Two years after taking office promising to cut senior bureaucrats down to size, the Democratic Party of Japan is realizing it may need the help of the mandarins after all.
Twice-weekly meetings of the vice ministers of the central government ministries were abolished under Prime Minister Yukio Hatoyama on the grounds that they bolstered bureaucratic power. But the new administration under Yoshihiko Noda is now backtracking on the decision, reinstating regular Friday meetings of the senior officials.
On Sept. 9, 17 vice minister-level bureaucrats gathered at the Prime Minister's Official Residence for a working lunch.
Chief Cabinet Secretary Osamu Fujimura addressed them: "I want all of you to respond appropriately, because Renho, the state minister in charge of government revitalization, will be working aggressively (to reduce wasteful spending)."
The meeting was chaired by Makoto Taketoshi, who was promoted to deputy chief Cabinet secretary from the vice minister position at the Ministry of Land, Infrastructure, Transport and Tourism by Noda. The officials discussed post-quake reconstruction, the damage inflicted by Typhoon No. 12 and responses to the yen's soaring exchange rate.
Previously, vice-ministerial meetings were held every Monday and Thursday, and decided which bills and Cabinet orders would be approved at Cabinet meetings. In its 2003 campaign manifesto, the DPJ pledged to abolish the gatherings, labeling them a symbol of bureaucratic dominance. One of the first things Hatoyama did after becoming prime minister in 2009 was to deliver on the promise.

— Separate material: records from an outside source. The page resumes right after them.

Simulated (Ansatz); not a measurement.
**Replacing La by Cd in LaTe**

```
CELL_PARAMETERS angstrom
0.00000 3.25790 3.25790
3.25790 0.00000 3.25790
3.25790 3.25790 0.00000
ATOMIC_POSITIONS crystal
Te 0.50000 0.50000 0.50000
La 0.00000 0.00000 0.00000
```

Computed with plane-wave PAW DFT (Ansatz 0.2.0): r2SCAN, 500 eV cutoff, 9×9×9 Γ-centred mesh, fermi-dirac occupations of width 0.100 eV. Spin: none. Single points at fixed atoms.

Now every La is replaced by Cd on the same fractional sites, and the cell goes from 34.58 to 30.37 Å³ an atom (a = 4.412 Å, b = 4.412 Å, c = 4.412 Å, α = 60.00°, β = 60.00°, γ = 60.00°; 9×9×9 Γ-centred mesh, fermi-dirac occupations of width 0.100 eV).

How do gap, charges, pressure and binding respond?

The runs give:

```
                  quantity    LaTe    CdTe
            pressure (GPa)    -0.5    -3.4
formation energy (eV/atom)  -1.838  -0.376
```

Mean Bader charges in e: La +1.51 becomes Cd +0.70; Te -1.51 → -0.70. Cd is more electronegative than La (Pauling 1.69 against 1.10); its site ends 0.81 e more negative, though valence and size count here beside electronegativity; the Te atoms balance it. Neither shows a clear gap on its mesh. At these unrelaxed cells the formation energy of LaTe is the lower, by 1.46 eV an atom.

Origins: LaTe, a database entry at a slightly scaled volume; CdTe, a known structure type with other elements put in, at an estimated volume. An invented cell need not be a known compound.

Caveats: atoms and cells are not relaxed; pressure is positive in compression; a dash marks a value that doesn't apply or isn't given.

Decisions concerning each central government ministry were to be made by the minister, senior vice ministers and parliamentary secretaries.
However, Hatoyama's administration suffered as information from the bureaucratic machine began to dry up following its reforms. Wavering over the relocation of the U.S. Marine Corps Air Station Futenma exposed problems with the new policymaking structure and politicians' vulnerability without bureaucratic support.
Naoto Kan, Hatoyama's successor, tried to remedy the problem by appointing Yoshito Sengoku as chief Cabinet secretary, partly because he had the trust of many central government bureaucrats. Last December, Sengoku asked the ministries to allow vice ministers to sit in on the meetings of the minister, senior vice ministers and parliamentary secretaries, saying their presence would make implementation of decisions easier.
After the Great East Japan Earthquake, a liaison council made up of the vice ministers of all ministries was established. The latest move to hold liaison council meetings every Friday looks very like a reinstatement of the pre-DPJ government structure.
Asked by reporters if the Friday gathering was effectively a return to the old vice-minister meetings, Taketoshi said: "It is important to share information and the meetings are useful for improving communications."
At a Sept. 9 news conference, Fujimura insisted: "It will become a much wider ranging meeting than in the past. It should by no means be considered a revival of the vice ministers meetings."